#4 - Saying ‘Zee’, not ‘Zed’
Saturday, March 22nd, 2008I’m Canadian, and as a Canadian, you’re supposed to spell differently. Colour, Behaviour; you have to add those superfluous u’s. The whole thing is the fault of America, obviously. It sounds like something that Benjamin Franklin would do for the advancement of the colonies.
I say ‘zee’, not ‘zed’.
It’s a decision I made when we were learning the alphabet, way back in Kindergarten. I knew there was a different way to say the last letter. What if I did it differently, everyday, for the rest of my life, without any regards to the consequences of teachers correcting me or of getting beat up with hockey sticks? Everyone knew what Zee meant. We all watched Knightrider and A-Team and we knew the current year to date count of murders in Detroit (the cable stations used the Detroit affiliates of ABC, NBC, and CBS). I would never be misunderstood. And I stood by this principle for the rest of my life. I didn’t follow the American way for everything; I cannot converse in Fahrenheit, for example. I have no idea of what the weather is like at 58 in Fahrenheit at all, despite following the weather in the newspapers for years. Canadians as a whole do the same thing: I, and the other non-savants in Canada, do not know our weight in kilograms despite living in a metric country.

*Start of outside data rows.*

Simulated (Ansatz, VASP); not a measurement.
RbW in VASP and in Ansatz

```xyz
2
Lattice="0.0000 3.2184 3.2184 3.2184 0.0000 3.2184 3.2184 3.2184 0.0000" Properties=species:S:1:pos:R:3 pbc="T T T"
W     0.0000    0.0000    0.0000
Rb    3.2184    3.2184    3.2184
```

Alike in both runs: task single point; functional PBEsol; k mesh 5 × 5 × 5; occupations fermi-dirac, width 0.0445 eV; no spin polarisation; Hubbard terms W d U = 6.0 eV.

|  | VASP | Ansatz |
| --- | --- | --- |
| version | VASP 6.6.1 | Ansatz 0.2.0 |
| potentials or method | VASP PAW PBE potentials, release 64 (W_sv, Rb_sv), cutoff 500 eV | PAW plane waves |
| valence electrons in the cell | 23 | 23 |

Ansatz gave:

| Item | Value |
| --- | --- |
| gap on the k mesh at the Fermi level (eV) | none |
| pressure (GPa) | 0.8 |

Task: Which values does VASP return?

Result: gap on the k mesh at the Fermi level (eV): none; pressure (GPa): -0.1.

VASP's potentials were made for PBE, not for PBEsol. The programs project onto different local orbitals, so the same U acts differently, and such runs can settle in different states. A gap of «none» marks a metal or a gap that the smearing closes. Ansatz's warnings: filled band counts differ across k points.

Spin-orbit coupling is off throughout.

By saying ‘zee’, I could uncover the personality of other people. It was a way to get ‘tells’ out of people in an innocuous fashion. Some people were quite offended by this. It’s easier to say. It’s faster. For a time in my life when I was a teenager, it was the American way to do it — the better way. They had stealth bombers protected by marines with machine guns on the tarmac of the Minot, North Dakota air show. There are no machine guns in Canada. In the mind of a teenager, Q.E.D.